Reading my words from three years ago makes me realize how far I’ve come. How much more confident I am in who I am as a person and what my purpose in life is. How much better I’ve adjusted to this military base than the last. I have isolated myself to a certain extent but it no longer hurts me.
I feel like I have grown so much in the past few years and reading my words made me realize what a culminating practice becoming yourself is. It is so fascinating to me how I can be a different person this week than last week because of a struggle I have overcome or just something I have learned that has changed my perspective. Because my perspective on life, religion, education, marriage, politics, everything has changed over the last few years. I have truly grown into myself. And yet… if these last few years have been so formative for me, what will the next few be like? Will my writing feel naive and dated if I read it back in a few years? That is what scares me about blogging or even journaling. I feel like I’m always ashamed when I read it later.
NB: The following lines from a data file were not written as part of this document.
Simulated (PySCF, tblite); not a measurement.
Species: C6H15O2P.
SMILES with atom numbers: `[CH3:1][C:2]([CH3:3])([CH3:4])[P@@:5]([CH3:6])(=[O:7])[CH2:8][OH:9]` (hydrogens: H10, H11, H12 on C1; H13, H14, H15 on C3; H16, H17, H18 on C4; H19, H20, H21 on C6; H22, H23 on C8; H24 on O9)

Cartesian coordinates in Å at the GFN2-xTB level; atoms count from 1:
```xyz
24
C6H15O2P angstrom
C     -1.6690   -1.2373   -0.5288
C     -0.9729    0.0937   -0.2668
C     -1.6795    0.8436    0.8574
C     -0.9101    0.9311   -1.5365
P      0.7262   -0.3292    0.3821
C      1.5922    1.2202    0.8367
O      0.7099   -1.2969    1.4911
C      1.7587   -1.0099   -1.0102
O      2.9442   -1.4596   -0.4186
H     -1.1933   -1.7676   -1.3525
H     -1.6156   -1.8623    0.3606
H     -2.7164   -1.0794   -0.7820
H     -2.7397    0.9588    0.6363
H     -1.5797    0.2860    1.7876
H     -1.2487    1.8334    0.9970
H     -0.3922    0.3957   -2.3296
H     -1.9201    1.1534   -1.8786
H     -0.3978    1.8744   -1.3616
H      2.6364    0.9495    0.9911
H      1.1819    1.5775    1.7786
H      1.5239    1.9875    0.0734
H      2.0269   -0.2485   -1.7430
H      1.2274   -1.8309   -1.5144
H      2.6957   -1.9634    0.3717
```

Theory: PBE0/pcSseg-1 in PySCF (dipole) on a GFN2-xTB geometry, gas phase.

Ashamed of the authentic feelings that lead me to write them out and perhaps share them on the internet.
But should I be ashamed of being a different person than I was when I wrote something years ago? It shows that I’m growing and learning and becoming more me every day and year.
This has probably been one of my most successful years in quite some time. I’m doing well in my classes and am getting closer and closer to being in the classroom. I’ve been killing my reading goal and learning to find different perspectives than my own. And I’ve managed to form a relatively healthy relationship with exercise and my body is improving (slowly).
And yet, I still find fault with myself. I still struggle with not being good enough or not improving quickly enough.
Maybe I should take some time to appreciate how far I’ve come and how much better my life has been in the past year. Sometimes it is so sad to me how much time I spent being unhappy in such a beautiful and wondrous environment. I’ll never know if I just wasn’t in the right place at the time or if the chaotic and crowded environment of Japan doesn’t meet my needs. I wish I had the ability to know which and yet, once again, I have to think it was a little bit of both.